Published Jul 30, 2012White Poppy's decayed psych was the perfect beginning for a well-curated show, with both Peaking Lights and locals V.Vecker Ensemble showcasing new records. Quietly colour-saturated, the two-piece's fuzzy guitar loops and vocal bliss-outs were happy to float in a blurry, half-high kind of way, hiding melodies just beneath the surface.
Led by composer Keith Wecker and featuring members from the likes of Nü Sensae, No Gold and Basketball, V.Vecker Ensemble are a hefty combo boasting a good half-dozen members, displaying a pretty classic jam-band take on sun-soaked, early Not Not Fun kinds of rock hypnosis. Though not gunked-up with the same psych murk, Sun Araw-style guitar repetitions got particularly freeform on the 20-minute "In the Tower" with the same heavy-hitting '70s riff set on repeat. Celebrating their newly birthed vinyl release, the set was as tension-packed as it was mesmeric.
Wisconsin duo Peaking Lights are out on the album release tour for Lucifer, their debut on Mexican Summer. The reclusive, desert-cabin myth that shrouded their earlier tapes on the Night People label like Imaginary Falcons and Space Primitive has lifted, but the ultra-delirious and circular negotiations with dub motifs are still there more than ever. All those dub and funk mixes, they recently put together make a lot of sense in the context of the more clean, controlled haze of Lucifer.
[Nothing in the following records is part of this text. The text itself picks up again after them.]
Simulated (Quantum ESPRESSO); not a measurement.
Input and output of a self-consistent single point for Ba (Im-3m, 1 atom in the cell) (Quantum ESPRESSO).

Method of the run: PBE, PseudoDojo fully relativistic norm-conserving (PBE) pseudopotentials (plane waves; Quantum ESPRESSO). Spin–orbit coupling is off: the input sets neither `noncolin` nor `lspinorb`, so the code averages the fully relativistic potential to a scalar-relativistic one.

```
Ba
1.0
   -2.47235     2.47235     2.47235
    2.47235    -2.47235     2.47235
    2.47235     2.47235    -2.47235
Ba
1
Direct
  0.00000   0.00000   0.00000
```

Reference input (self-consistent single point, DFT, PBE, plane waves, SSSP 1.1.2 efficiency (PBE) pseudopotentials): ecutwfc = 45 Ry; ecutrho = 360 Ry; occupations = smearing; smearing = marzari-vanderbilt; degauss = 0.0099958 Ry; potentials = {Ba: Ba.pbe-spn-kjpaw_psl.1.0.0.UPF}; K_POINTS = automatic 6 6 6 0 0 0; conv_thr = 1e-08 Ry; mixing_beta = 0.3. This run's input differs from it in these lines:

Bass-focused coasters from the new LP like "Cosmic Tides" and "All the Sun That Shines" (from the previous 936 album) seemed to work best, though others like "LO HI" with a giant, reverberant vocal mist at the front were more hypnotic. On those recordings, they've tapped into some more specifically retro signifiers like flutes and clear-cut reggae drum delays, but in the live setting, there's a blurry continuity between all their material.
It's always been Peaking Lights' oblique sense of wonder that stands out the most, and this was still obvious even alongside their fondness for incessant grooves at the Biltmore.